As per discussion here there needs to be 2 things that can be improved wrt managing filter subscriptions. Noticed the behaviour while debugging for filter delay errors and observations of lot of idle subscriptions on status sharding fleet nodes. Noticed while simulating some other test behaviour.

Suggested solution

  1. Filter subscriptions that are idle (i.e subscription exists but peer not reachable even after some amount of time - maybe 5/15/30 mins or even lower) can be removed as it is expected from lightNode to resubscribe to filter when it comes back online. Suggestions wrt time to be considered for a subscription to be idle - 5 mins, 15 mins or 30 mins
  2. When subscriptions are created by using random peerids but from same IP address, looks like subscriptions still remain eventhough peer-manager kicks in and disconnects peers beyond colocation limit

Alternatives considered

None

Additional context

https://discord.com/channels/1110799176264056863/1184634939220709468 can be referred

Acceptance criteria

QA Test Scenario Description

Scenario 1

  1. Scenario 2

NagyZoltanPeter commented 7 months ago

@chaitanyaprem While I do agree on subscription management should happen with time-to-live tracking, meaning we expect clients to use filter ping to renew their subscriptions TTL, I would argue with the second criteria. I would not mix peer management with filter subscriptions at all. So if a peer connection is accepted than wee should be able to maintain it's subscriptions. On the other hand current, existing solution in nwaku use a 1 min period to check active peers and maintain subscriptions db. If that is not working properly that's a bug, I will check it.

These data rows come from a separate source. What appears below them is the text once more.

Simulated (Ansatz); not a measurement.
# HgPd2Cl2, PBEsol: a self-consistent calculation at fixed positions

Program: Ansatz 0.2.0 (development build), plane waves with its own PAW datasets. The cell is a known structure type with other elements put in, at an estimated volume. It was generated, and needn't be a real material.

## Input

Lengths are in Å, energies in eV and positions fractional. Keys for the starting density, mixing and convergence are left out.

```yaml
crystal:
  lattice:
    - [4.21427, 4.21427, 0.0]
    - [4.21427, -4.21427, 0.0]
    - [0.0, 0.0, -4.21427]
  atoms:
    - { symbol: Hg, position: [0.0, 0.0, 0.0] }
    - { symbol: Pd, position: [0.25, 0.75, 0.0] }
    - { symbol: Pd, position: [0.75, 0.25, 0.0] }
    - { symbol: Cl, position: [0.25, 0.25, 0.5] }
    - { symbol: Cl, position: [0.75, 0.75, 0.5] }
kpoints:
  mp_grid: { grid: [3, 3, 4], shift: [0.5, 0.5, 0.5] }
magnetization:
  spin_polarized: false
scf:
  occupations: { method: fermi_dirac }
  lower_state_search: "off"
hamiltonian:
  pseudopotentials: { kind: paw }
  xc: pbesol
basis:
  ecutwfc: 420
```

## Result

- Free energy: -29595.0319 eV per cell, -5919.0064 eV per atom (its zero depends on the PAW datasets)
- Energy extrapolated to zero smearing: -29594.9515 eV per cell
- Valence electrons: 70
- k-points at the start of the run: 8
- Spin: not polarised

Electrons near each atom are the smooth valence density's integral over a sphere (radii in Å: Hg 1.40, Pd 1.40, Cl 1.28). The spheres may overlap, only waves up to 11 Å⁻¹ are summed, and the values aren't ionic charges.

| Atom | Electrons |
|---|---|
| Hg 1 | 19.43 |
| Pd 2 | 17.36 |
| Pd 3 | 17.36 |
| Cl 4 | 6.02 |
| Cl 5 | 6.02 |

chaitanyaprem commented 6 months ago

@chaitanyaprem While I do agree on subscription management should happen with time-to-live tracking, meaning we expect clients to use filter ping to renew their subscriptions TTL, I would argue with the second criteria. I would not mix peer management with filter subscriptions at all. So if a peer connection is accepted than wee should be able to maintain it's subscriptions. On the other hand current, existing solution in nwaku use a 1 min period to check active peers and maintain subscriptions db. If that is not working properly that's a bug, I will check it.

I guess if point-1 is handled, point-2 would get addressed automatically. Once you start to have TTL tracking on subscriptions, filter client connections that are disconnected by peer-manager would get removed automatically by this expiry.

But I am wondering if this could lead to a loophole which can be exploited by someone. e.g : If i issue constantly filter subscribe requests in a loop from same IP by using different peerIDs, the service-node would get a flood of connections and filter requests. Peer-manager would disconnect all connections, but filter protocol would still be flooded with subscriptions which are invalid and stay there until the TTL kicks-in.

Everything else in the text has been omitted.